A thrifty value with some flaws. The 2022 Toyota Prius Prime has many positives going for it. Its fuel economy is solid, the price is right, and it has loads of standard features. However, it has some serious styling issues that could turn away many buyers.

Continue reading to find out if the Prius Prime’s good parts outweigh its bad.

Plenty of cargo room but limited rear headroom. The Prius Prime’s relatively small footprint is deceptive when it comes to cargo-hauling capabilities. This plug-in hybrid (PHEV) can haul up to 27.4 cubic feet of cargo with the rear seats upright despite its smallish body. Fold those back seats, and the Prius Prime does its best crossover impersonation with up to 50.7 cubes of cargo room.

Toyota touts the Prius Prime as a five-passenger vehicle, but its rear seat is a little too narrow for any comfort when sitting three across. Also, the Prius Prime’s rear glass interferes with rear-seat headroom, making things feel a little tight at just 37.4 inches. This is common among other plug-in sedans, but the Kia Niro Plug-In Hybrid offers a more tall-person-friendly 39.1 inches.
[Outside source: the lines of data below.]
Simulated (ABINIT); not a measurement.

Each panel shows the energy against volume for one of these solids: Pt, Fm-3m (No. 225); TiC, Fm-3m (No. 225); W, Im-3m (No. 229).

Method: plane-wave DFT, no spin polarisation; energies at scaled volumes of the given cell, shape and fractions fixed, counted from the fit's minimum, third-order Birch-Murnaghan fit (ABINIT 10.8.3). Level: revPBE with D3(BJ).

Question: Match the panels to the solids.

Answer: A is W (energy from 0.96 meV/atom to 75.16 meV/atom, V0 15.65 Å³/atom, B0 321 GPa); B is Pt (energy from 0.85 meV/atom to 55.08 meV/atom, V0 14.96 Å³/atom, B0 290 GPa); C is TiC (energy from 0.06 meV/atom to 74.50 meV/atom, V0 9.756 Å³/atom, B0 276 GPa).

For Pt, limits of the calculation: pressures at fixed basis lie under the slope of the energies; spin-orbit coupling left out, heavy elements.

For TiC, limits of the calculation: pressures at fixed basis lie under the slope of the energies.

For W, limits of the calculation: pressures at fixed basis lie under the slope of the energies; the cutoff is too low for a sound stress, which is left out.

Fuel efficient but lacking EV range. The 2022 Toyota Prius Prime is perky off the line but quickly loses steam, though it is a rather thrifty powertrain at 54 miles per gallon combined. This easily beats the Niro PHEV (46 mpg) and Honda Clarity PHEV (42 mpg), and narrowly trumps the Hyundai Ioniq PHEV (32 mpg).

Where the Prius Prime falls behind is its 25 miles of all-electric range. The closest to it is the Niro’s 26 miles of range, and the IONIQ is even higher at 29 miles. The Honda Clarity trounces it at 48 miles, though.

Plenty of value but loses points for style.At $29,245 (destination fees included), the 2022 Toyota Prius Prime is a decent value. Plus, it comes standard with a seven-inch touchscreen, Amazon Alexa, Apple CarPlay, Android Auto, three USB ports, and Bluetooth connectivity. On top of that, it includes standard automatic emergency braking with pedestrian detection, active lane control, adaptive cruise control, and automatic high-beam headlights.

While a bargain is nice, the Prius Prime’s styling requires a particular taste. Its wedge-like shape could be sharp, but its wild rear styling, misguided contours, and excessive triangular themes make it tough on the eyes.

Buyers looking for a more toned-down PHEV can find this in the Hyundai Ioniq and Kia Niro PHEV. If toned-down looks are your goal, you should skip the equally odd-styled Honda Clarity too.

Final thoughts. For buyers whose only concern is saving on fuel, the 2022 Toyota Prius Prime strikes a nice balance. Yes, its 25 miles of all-electric range is on the low side, but its 54 mpg combined is high relative to its competition. Plus, you can feel secure driving the Prius Prime thanks to its range of high-tech safety gear.

Buyers seeking a longer all-electric driving range can find this in the Honda Clarity, which travels 48 miles on a charge. Buyers who want a more traditional design and a roomier rear seat may prefer the Niro PHEV.

Buyers who don’t need the all-electric range can save some cash by stepping down to the standard Prius, which starts from $25,650 (destination fees included), which is nearly $4,000 cheaper than the Prime. The standard Prius delivers up to 56 mpg combined and even has an optional all-wheel-drive system for enhanced traction on slippery roads – the Prime has no AWD option.

As for the pricing, there is one thing to keep in mind. The Prius Prime still qualifies for a $4,502 federal tax credit, bringing its net cost closer to the Prius’ base price. Also, often has a $1,500 customer cash rebate, and folks in Calfornia can get another $450 California Clean Fuel Reward (CCFR).